Discretionary Stocks Continue to Impress
Carl Noble+ | May 31, 2012
Since the stock market made its recent high on April 2nd (in the S&P 500), there has been a noticeable shift in sector performance. As they often do during periods of market indigestion, defensive sectors such as Health Care, Consumer Staples, and Utilities have been outperforming. Meanwhile, the cyclical sectors of the market that had previously been leading are now underperforming. The notable exception among cyclicals is the Consumer Discretionary sector, which not only continues to outperform the broad market even during this correction, but is the best performing sector this year by a decent margin.
As the name implies, the Consumer Discretionary sector consists of companies that are leveraged to discretionary spending, which is funded by the portion of income left over after covering bills and other essential spending. They operate in industries like retail, housing, restaurants, leisure, entertainment, etc.

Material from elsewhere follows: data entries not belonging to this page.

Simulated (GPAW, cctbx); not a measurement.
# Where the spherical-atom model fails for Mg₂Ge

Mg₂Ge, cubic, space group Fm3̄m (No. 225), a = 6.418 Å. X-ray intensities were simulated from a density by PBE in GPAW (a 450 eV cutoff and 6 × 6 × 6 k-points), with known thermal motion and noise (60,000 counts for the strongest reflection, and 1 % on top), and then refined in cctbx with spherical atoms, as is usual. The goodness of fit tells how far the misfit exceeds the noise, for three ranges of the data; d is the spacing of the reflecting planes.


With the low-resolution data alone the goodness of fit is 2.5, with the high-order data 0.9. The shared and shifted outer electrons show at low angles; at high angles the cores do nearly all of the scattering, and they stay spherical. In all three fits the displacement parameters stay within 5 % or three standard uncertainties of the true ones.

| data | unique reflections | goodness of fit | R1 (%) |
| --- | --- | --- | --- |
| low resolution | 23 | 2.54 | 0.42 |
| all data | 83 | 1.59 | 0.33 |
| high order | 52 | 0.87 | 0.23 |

Interestingly, despite still high unemployment and soft wage growth, there are some bright spots for consumers. For example, the household debt service ratio (see below), which is an estimate of the required payments on outstanding mortgage and consumer debt as a percentage of disposable personal income, has fallen from a high of nearly 14% down to 10.8%, the lowest since the early 1990s. This is partially due to the effect of much lower interest rates, mortgage writedowns, etc., and suggests that there’s less of a burden on consumers from these types of payments, and thus a boost in spending power. In addition, in recent weeks the average price of a gallon of gasoline has fallen by more than 30 cents, also resulting in more spending power for consumers.
The bottom line is that Consumer Discretionary stocks continue to be a bright spot in this market, much to the surprise of some observers, and is a sector that we believe still offers attractive investment opportunities.